Question

An army tank 3.9 m wide needs to travel 47 m to cross a minefield. The enemy that laid the minefield is known to have a standard practice of randomly
placing 160 mines per hectare (10 000 m2). The tank will set off any mine that it passes over. If the tank sets off a single mine then the armour protecting
the engine will crack, but the engine will keep working. However, setting off a second mine will damage the engine and stop the tank in its tracks. What is
the probability that the tank will make it to the other side of the minefield? (Answer to 2 decimal places)
____________
Assume that the tank makes it to the other side. What is the probability that the armour protecting the engine will not have been cracked? (Answer to 2
decimal places)
____________
Assume that there is another minefield with the same density of mines that is wide enough that it is unlikely that a tank will be able to get to the other side
without being stopped. A large number of tanks line up side by side and start crossing this minefield. What do you expect the median distance travelled by
the tanks to be. (Answer to 2 decimal places)*
____________
*Note: Less tanks would be blown up if they followed one another, as the first tank would explode the mines and the following tanks would have a clear
path. This is not happening in this question because the commander is worried that it is easier for the enemy to shoot tanks when they all follow the same
line.

Answer 1

(a) Area of the field which the tank needs to cover = 3.9 x 47

                                                                        = 183.3 m²

For simplicity, we can assume that the area of the minefield is 10000m². It will not make any difference in the final result.

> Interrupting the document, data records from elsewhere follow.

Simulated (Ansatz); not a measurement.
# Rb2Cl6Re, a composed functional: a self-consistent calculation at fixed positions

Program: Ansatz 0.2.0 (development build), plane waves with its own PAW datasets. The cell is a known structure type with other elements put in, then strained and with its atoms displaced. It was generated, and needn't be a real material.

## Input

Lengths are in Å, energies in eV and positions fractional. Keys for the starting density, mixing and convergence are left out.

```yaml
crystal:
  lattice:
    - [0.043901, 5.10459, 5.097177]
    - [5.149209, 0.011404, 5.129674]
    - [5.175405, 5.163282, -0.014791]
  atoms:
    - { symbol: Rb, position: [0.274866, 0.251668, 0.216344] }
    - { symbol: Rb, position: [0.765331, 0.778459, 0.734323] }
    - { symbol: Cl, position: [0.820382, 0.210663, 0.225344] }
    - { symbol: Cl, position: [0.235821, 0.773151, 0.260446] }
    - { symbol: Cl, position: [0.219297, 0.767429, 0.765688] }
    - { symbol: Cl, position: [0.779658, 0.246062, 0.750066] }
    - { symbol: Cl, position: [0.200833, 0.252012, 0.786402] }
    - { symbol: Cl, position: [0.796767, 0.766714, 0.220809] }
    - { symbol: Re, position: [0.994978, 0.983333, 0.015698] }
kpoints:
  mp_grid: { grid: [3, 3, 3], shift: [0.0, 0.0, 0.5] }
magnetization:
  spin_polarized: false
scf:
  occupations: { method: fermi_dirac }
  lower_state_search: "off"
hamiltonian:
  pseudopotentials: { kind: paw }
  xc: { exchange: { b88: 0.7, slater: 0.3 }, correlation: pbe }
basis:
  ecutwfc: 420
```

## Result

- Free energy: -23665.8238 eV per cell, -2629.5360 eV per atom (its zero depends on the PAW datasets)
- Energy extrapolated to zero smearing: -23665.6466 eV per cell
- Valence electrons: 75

So the tank's path is 0.01833 of the field.

A tank can make it to the other side of the minefield if there are either 0 or 1 mines in the tank's path.

Consider the situation:

A single mine can be in the tank's path with probability 0.018 and will not be in the tank's path with probability 0.98. This is true for all 160 mines.

So, the number of mines in the tank's path is a binomial random variable with p = 0.018 and n = 160.

Probability that there are 0 mines in the tank's path = (1 - 0.01833)¹⁶⁰

                                                                           = 0.052

Probability that there is only 1 mine in the tank's path = (1 - 0.01833)¹⁵⁹ (0.01833)¹ x 160

                                                                              = 0.15481

So, probability that the tank will cross the field = 0.052 + 0.158

                                                                    = 0.21

(b) The armor protecting the tank's engine will not be cracked if there were no mines in the tank's path. We are given that the tank has made it to the other side of the field. So we know that there were either 0 or 1 mines in the tank's path. We need to find the probability that there were 0 mines in its path.

Probability that the tank's armor will not be cracked = 0.052/0.21

                                                                           = 0.25

(c) This question is a bit ambiguous. We need more information to solve it. ('large number' of tanks??)